Sound unlikely? In fact, many smart CE companies (Apple, Microsoft, Google, HTC) are already working on this new screen. When it arrives, experiences you’ve only seen in the movies will become the stuff of everyday life.
When you look through a small hole, things on the other side appear blurry. This is because when a ray of light passes through a hole on its way to your retina, it spreads out a little. Think of watching a wave from the ocean hit a sea-wall with a narrow opening: The way the straight wave becomes a ripple spreading out on the other side is the same as what happens to rays of light when they go through a hole.

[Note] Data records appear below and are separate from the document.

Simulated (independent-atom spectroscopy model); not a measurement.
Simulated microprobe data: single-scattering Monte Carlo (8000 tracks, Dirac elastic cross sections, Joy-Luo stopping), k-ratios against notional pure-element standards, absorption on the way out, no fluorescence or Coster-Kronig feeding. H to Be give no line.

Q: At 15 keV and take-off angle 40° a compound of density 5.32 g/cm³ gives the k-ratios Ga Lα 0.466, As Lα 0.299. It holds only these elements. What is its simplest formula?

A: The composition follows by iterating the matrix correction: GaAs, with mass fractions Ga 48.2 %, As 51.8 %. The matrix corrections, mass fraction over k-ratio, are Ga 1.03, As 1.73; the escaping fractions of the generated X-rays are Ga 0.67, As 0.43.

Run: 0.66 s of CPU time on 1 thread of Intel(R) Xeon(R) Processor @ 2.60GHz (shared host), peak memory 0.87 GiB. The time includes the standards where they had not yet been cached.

You can play with this by making your own “pinhole camera” and looking through it at text far away. The smaller the hole, the blurrier. And your iris is, of course, also a hole.
Source: Getty Images: Carmelo Geraci/EyeEm
This means that our eyes, given their size, have only a certain ability to see detail. For the human pupil, at about 5 millimeters across, we can express this limit in pixels-per-degree, and the number is around 60. So, for example, if you hold a quarter at arm’s length away from your eye, it’s going to take up about 2.5 degrees of your view, which means that a little square display of 150 pixels across will look “perfect” to your eye. Any more pixels will be a waste because you wouldn’t be able to see them.
Starting in about 2010, our smartphone displays reached that level of quality, where we could no longer see the pixels, even held as close to our face as comfortable — a change that you may remember Apple aptly branding the “Retina” display. Even big-screen TVs have now reached that same limit . Anything beyond 4K is a waste of money because you can’t see the difference unless you are sitting so close you can feel the heat from the screen!
This means that a 6-by-3-inch phone held in our hands is never going to take up more than a tiny part of our field of view, and will never be able to show us more than the few dozen lines of text we can read on it today.
But both our appetite and capacity for digesting visual information is tremendous. We love screens, and the bigger the better. We would love it, for example, if our laptops could magically unfold to have four screens instead of just the one (like those super-cool folding ones on Westworld).
Ideally, we’d be able to see screens in every direction, with the option to turn them off when we want to pay the closest attention to the real world. And these will be a far cry from early prototypes like Google Glass, which had an even smaller field of view and text/information capacity than your smartphone display.
That is exactly what is being worked on: If you could fix the screen in front of your eyes with lenses that make it comfortable to look at, and which also have the ability to precisely sense the rotation of the head, you could create a magic new “screen” that completely surrounds you with pixels too small to be seen. Wherever you turn your head, the pixels right in front of your eyes would change to display the part of the virtual screen where you are looking.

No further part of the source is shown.